Mixed Media: Is it time to say goodbye to Ad Club Bombay and the Abby?

Award results leaking for three consecutive years, jury members fighting over reported wrongdoings, and an activity calendar that is no longer as good as it used to be has made the Advertising Club Bombay lose all its sheen and glory, feels Pradyuman Maheshwari.

e4m by Pradyuman Maheshwari
Published: May 4, 2010 8:25 AM  | 5 min read
Mixed Media: Is it time to say goodbye to Ad Club Bombay and the Abby?

Very often in its lifecycle, a product, service or organisation loses relevance. Rather than provide the desired effect, it doesn’t achieve what it set out to do. In my mind, the Advertising Club Bombay is one such organisation, which has lost all its sheen and glory. Other than a few cool and not-so-cool activities, there’s little else that it does.

It’s not a Club with a physical presence like Press Club or a Bombay/ Delhi Gymkhana. So, even if as a journalist I may not care much about the Press Club’s activities, it’s a great place (at least in the renovated avatar in Mumbai), where one can drop by in the evening, have a drink and meet old friends. Despite not having a clubhouse, etc., given that most of India’s Madison Avenue mandarins are in Mumbai, the Bombay Club is by far the biggest (and most happening) in the country. Well, it still is, though in the last few years, I am not very sure whether it means anything at all to the fraternity.

There was be a time when the Club calendar was very active and had some excellent events. As a rookie journalist with The Indian Express, I remember being asked by the Business Editor to go for its meetings and write a two-para report. Later, in the early ‘90s, when I was with Mid-Day, the paper would sponsor many of the Club’s activities and I remember covering a few of them. I would look forward to the Ad Club Bombay’s events.

The annual awards – christened Abby in the mid-90s – were the high point of the year. They would go on endlessly, but were fun. They turned slick around the time Pradeep Guha took charge as President.

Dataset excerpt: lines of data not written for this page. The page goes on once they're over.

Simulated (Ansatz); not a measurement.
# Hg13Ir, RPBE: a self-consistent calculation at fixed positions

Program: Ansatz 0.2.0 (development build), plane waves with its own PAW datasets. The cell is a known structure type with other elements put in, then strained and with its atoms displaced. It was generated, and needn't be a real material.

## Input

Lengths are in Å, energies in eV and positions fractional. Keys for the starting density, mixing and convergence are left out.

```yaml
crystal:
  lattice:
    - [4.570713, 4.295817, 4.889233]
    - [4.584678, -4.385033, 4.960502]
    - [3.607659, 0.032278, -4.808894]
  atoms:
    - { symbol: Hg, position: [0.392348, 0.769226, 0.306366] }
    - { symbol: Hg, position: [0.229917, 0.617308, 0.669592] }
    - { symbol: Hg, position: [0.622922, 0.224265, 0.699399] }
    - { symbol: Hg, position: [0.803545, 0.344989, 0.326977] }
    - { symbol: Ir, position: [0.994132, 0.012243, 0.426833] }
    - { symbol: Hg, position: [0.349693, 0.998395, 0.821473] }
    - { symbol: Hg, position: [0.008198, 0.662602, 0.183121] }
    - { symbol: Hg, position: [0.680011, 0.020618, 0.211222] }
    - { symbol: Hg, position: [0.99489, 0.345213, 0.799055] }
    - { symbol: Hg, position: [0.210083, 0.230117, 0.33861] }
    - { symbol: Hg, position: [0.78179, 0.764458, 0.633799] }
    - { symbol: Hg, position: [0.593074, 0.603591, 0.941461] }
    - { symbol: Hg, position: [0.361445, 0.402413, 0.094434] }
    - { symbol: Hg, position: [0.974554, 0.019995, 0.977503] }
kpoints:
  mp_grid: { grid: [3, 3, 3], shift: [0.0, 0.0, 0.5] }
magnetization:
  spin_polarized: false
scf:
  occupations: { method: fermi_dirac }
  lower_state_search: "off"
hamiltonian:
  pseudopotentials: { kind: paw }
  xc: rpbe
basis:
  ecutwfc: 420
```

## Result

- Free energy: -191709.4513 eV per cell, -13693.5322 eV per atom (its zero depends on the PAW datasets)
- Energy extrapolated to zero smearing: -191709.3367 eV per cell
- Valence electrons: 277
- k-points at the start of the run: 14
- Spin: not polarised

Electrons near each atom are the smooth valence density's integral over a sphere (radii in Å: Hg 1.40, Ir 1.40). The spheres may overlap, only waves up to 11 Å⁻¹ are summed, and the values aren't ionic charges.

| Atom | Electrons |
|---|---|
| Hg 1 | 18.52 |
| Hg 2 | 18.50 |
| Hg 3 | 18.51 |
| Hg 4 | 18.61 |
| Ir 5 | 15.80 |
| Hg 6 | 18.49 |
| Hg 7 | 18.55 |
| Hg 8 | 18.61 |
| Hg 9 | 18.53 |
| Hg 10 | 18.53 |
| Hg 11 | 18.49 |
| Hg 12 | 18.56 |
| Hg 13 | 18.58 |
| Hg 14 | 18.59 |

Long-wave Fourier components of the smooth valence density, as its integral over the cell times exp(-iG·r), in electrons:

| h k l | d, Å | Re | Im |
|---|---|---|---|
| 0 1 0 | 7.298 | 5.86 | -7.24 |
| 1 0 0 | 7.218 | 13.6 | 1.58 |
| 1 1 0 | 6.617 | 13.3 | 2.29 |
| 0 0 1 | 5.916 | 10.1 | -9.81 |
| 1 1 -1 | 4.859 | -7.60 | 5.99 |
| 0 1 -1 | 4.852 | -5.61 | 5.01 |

All was well until three years back when the industry felt that it made sense to have just one awards event instead of two and so the Abby became an integral part of GoaFest. For the first two years of GoaFest, the Advertising Agencies Association of India (3As of I) would have its own awards show and there was intense rivalry with the Abby.

So, it was with some relief that the Abby went to GoaFest. However, that’s around the time when the problems started. The Creative Abby – the mainstay of GoaFest – saw its results leaked to The Economic Times in 2008. There was much sound and fury over it, but only to see an encore last year. And once again this year.

There was a bit of an outcry when I raised a few tough questions and asked the GoaFest and Ad Club top guns to quit, accepting moral responsibility for the awards leaking for the third consecutive year. None of that happened. Some in adland felt the results leaking wasn’t a great deal. In fact, as I figured, given the number of fake ads that make it to the Abby, not many take the awards very seriously… except, of course, those who win or don’t win them.

And now, we have a fresh controversy with two seasoned men in the industry slugging it out over some reported wrongdoings at the jury meet. The GoaFest chairperson was quick to slam a report on the issue, but we are still waiting for the truth on this.

Perhaps we’ll never get to know.

The GoaFest/Ad Club guys say that there is an internationally renowned auditor checking on the awards process and that all members of the jury are required to sign a non-disclosure agreement. But having been on the Ad Club jury for a bit, I can tell you that both of these are a joke. The auditors’ representatives aren’t able to police the process effectively. As for the NDA, that the results have leaked all these years indicates that no one really cares a fig about disclosure.

Since there’s no legal action that can taken for a newspaper leaking the results, the only way to reprimand it would have been to bar entry to its reporters and executives. The Ad Club Bombay, as the custodians of the Creative Abby awards, could’ve asked GoaFest to do it. After all, they’ve been spoilers all these years. But the fact that no such ban happened raises uncomfortable questions.

My belief is that if this is how it’s going to continue to function, it’s possibly better that the Ad Club stops being an embarrassment for the community. Some of its better-run events – like the Effies and Media Abby – can still be held, possibly under the aegis of the 3As of I at GoaFest. As for the Creative Abby, well, from the way things appear to be going, I’m sure nothing much will be done even next year.

My worry is that there is no one to really check the functioning of the Advertising Club. There’s a government and BCCI policing Lalit Modi and his IPL, there’s a Sports Ministry lording over Suresh Kalmadi and the various associations, but our esteemed Ad Club Bombay and Abby organisers have no one to caution them if they go wrong.

These adwallahs, I tell you, have all the luck.